Tuesday, October 25, 2016

Past Tired and Broken

Tuesday of Week 30 in Ordinary Time
Ephesians 5:21-33 (I am taking it to 6:9 for the sake of good context)

 

"It is important to acknowledge that the text presents a vision of household relationships, rooted in an ancient setting, that is considered unjust today...and in the case of slavery completely immoral." 
(Sacra Pagina, Vol 17, 341)

There is no easy way of taking the patriarchal sting out of this text.  The metaphor at work relates the husband to God, and the wife to the human community...but it is metaphorical language.  It just doesn't communicate today.  Most of us can't get past the sting.

The author of Ephesians uses the form, household codes (a standard in Greco-Roman philosophical writing) as a way of setting Christians noticeably apart from non-believers, so it seems that the most fruitful way to discern any timeless value in the text is to look for what is different.  

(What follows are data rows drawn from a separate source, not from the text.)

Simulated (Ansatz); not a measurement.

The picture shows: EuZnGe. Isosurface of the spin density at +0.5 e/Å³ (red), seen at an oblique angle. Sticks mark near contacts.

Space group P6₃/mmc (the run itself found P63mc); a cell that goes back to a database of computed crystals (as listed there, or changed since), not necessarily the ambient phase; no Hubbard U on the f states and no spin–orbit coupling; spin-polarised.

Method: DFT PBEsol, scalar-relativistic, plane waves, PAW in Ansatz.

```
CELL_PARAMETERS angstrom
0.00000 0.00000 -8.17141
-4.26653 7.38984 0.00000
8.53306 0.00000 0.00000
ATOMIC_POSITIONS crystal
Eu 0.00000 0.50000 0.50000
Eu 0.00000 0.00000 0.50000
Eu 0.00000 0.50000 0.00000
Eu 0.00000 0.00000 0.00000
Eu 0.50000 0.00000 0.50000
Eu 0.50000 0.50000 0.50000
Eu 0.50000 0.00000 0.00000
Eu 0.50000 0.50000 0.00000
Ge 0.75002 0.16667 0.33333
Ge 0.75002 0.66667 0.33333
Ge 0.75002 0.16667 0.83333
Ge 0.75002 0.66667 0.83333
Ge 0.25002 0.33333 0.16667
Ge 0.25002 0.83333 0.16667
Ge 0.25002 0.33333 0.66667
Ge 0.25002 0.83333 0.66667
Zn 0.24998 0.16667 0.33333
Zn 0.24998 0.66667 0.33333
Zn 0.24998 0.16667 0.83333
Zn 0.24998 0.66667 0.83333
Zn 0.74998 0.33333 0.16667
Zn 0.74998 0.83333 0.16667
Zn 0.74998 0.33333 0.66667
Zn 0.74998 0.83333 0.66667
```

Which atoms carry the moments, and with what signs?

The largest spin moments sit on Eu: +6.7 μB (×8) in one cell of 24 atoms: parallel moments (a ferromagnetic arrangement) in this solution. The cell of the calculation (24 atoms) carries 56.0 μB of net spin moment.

Today I am going to take my cue from the lines that bookend this pericope.  
Verse 5:21:  Brothers and sisters: Be subordinate to one another out of reverence to Christ.
This is something central to the Christian way of life.  It would have been noticeably different from the culture at large.
Verse 6:9:  And masters, do the same thing to them, stopping the threatening knowing that both they and you have a master in heaven and with him there in so partiality.
The implication of living in relationship with a God who shows no favoritism continues to make ethical demands on human behavior. 

The wife/husband and slave/master metaphor is past tired and broken. It opens the scriptures up to being manipulated into supporting the very thing the Gospel intends to re-imagine. 

But trying to be more like the God in whose image and likeness I am made by cultivating a heart that refuses to begin with distinctionsthat is never tired or broken.